Regarding the data layout: Currently, we use the symbol identifier as “measurement” or metric and tags to identify whether it is a bid, ask or last price and the stock exchange it is coming from.
Is this a recommended way to setup the data for about 1M symbols and about 5 different stock exchanges?

So your data in line protocol looks roughly like

symbol1,type=bid,exchange=NYSE value=100 <timestamp>
symbol2,type=ask,exchange=NASDAQ value=100 <timestamp>

How likely would it be that there would be data like

symbol1,type=bid,exchange=NYSE value=100 <timestamp_1>
symbol1,type=ask,exchange=NYSE value=100 <timestamp_1>
symbol1,type=value,exchange=NYSE value=100 <timestamp_1>
symbol1,type=bid,exchange=NASDAQ value=100 <timestamp_1>
symbol1,type=ask,exchange=NASDAQ value=100 <timestamp_1>
symbol1,type=value,exchange=NASDAQ value=100 <timestamp_1>

where each point has the same symbol and timestamp, but of a different exchange or type?

hi,

thanks for your reply.

A query typically queries all data for one given symbol for the last n days (usually not more than 30 days). For instance:

SELECT * FROM symbol1 WHERE time > '2017-03-01T00:00:00Z'

In total 100K data points will be added per second (in peak times, more like 50K on average). There are 1M different symbols in total which they can be added to.

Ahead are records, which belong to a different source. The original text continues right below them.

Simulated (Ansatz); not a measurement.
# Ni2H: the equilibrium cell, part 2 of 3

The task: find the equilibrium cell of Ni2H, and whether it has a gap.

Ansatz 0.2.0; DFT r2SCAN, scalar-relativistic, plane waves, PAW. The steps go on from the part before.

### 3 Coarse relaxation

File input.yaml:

Therefore, the cardinalities of the different properties would be roughly:

symbol: 1M
type: 3
exchange: 10

very likely. Most of the times the different types are provided with the same timestamp simultaneously.

Thanks for your help!

Regards,
Michael

Awesome. In my mind there’s a few ways you could go about structuring your data.

Option 1
Have a single measurement stock_price with two tags ticker and exchange, and three fields bid, ask, and value.
In line protocol that would look like this

stock_price,ticker=<symbol>,exchange=<exchange> bid=1,ask=10,value=17 <timestamp_1>

To me, this is what I would consider to be the standard InfluxDB structure. This is because you can now do queries like

SELECT max(value) FROM stock_price WHERE time > now() - 30d AND exchange = 'NASDAQ' GROUP BY time(1d), ticker

where you do a GROUP BY ticker.

Option 2
Have a measurement for each ticker symbol a single tag exchange, and three fields bid, ask, and value.
In line protocol that would look like this

symbol_1,exchange=<exchange> bid=1,ask=10,value=17 <timestamp_1>

While there’s nothing technically wrong with this approach, having millions of measurements is usually a bit of a red flag to me. Additionally, you lose the ability to do things like run a GROUP BY across all of the symbols, but if you rarely run queries like this, that thats less of an issue.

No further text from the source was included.